How Not to Impress a Judge With Your Writing
As someone who has practiced for 30 years and won numerous legal writing awards, I'm often asked for advice on how to write to make the best impression…
September 30, 2019 at 03:59 PM
5 minute read
By John G. Browning
As someone who has practiced for 30 years and won numerous legal writing awards, I'm often asked for advice on how to write to make the best impression on judges. While a lot of this will depend upon the particular facts and law at issue in each case, let me offer some pointers on how not to write—thanks to the bad impressions made by lawyers in the following cautionary tales.
It's a Pleading, Not a Screenplay
Lawyers are frequently reminded that their complaints or petitions need to tell a story. While that's true, it's also good to remember that your audience is a judge rather than a bunch of Hollywood studio executives in a "pitch" meeting.
Lowell, Massachusetts lawyer Ilya Liviz will probably remember that next time, after being threatened with Rule 11 sanctions by U.S. District Judge Indira Talwani last December for filing a complaint that was in the form of a screenplay. Liviz chose the unusual format to draw attention to her civil rights lawsuit against Massachusetts' highest state court on behalf of an elderly grandmother whose driver's license was suspended for allegedly misusing her husband's handicapped parking placard. Liviz labeled the pleading a "Legal Code Jurist Production," included a "plot" summary, and divided the complaint into six acts, complete with stage directions, characters, and descriptions like "slight shadow appears as the officer approaches the unsuspecting Grandma; with his vehicle blocking her in, and the lights fully flashing." Liviz says the reason for filing the 18 page complaint in screenplay form was to attract attention. "I needed to get attention to the real issues here . . . the fact that people's rights are being deprived by the judiciary."
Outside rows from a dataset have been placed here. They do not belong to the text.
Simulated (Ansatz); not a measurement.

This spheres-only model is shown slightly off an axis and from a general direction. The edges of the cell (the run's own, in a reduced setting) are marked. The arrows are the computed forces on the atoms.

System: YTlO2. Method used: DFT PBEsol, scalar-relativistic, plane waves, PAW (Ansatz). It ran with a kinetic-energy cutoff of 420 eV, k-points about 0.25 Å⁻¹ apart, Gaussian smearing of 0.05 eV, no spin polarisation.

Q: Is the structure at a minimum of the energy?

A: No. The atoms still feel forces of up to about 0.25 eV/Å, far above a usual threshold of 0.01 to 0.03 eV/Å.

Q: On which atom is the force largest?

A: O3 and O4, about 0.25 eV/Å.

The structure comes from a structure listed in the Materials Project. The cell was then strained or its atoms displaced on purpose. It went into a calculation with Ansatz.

Judge Talwani, however, was not amused, and entered a December 3 order warning Liviz that his creative pleading doesn't satisfy federal procedural requirements for a "short and plain statement" showing entitlement to relief. Hopefully, Liviz's next pleading won't begin with "Coming soon, to a theater near you."
It's a Brief, Not a Comic Book
In 2012, attorney Bob Kohn was facing a quandary. He had been invited to submit an amicus brief in a landmark antitrust case brought by the Department of Justice against book publishers like Apple for ebook price fixing, but U.S. District Judge Denise Cote of the Southern District of New York had rejected his initial 25-page document. Faced with a five-page limit imposed by Judge Cote, Kohn decided on a (graphic) novel approach: he submitted his brief in comic book form.
Working with an illustrator who attends Harvard with Kohn's daughter, the music licensing lawyer relied on pictures and word bubbles to explain all about illegal downloading and how traditional notions of supply and demand may not apply to ebooks. Publishers Weekly called Kohn's cartoon brief "brilliant," a "not so subtle jab at the court for limiting such a complicated brief to five page briefs," and "widely digestible for the general public." Judge Cote, alas, was not persuaded. Just a day after Kohn submitted his brief, she entered a judgment approving the DOJ's settlement that Kohn was opposing. The moral of the story: judges may say that they want you to draw them a picture, but don't take it literally.
It's a Brief, Not Your Chance to Show Off Your Pop Culture Knowledge
In January, Reed Smith partner Eric Dubelier learned that U.S. District Judge Dabney Friedrich didn't share his fondness for pop culture.
Dubelier represented Concord Management and Consulting, one of a number of Russian entities and nationals accused of trying to influence the 2016 presidential election. In a brief questioning the special counsel's trustworthiness, Dubelier chose to invoke lines from the 1978 movie "Animal House" (analogizing the special counsel's argument to Otter's advice to Flounder—"You f-ed up—you trusted us") and Tweety Bird. Judge Friedrich told Dubelier that he needed to "knock it off" with his colorful briefs, describing them as "unprofessional, inappropriate, and ineffective."
And Judge Friedrich is hardly the only jurist to find some pop culture references to be tone deaf. In 2010, the Montana Supreme Court took exception with the choice of movie quotes employed by appellate counsel for Duane Belanus, who was appealing a rape conviction. When Belanus' brief on appeal opened with an expletive-laden quote from former boxer Mike Tyson in the 2009 film "The Hangover," the court called it "a peculiar choice for this case, given Tyson's conviction for raping an 18 year-old girl in Indiana in 1992, where his defense (like Belanus' here) was that the sex was consensual." The court observed that Belanus' attempt to channel that Tyson quote to excuse "outrageous acts committed while extremely intoxicated" to be "as delusional as it is unbelievable, and it is not surprising the jury didn't buy it."
John G. Browning is a Dallas-based attorney who handles a wide variety of civil litigation in state and federal courts.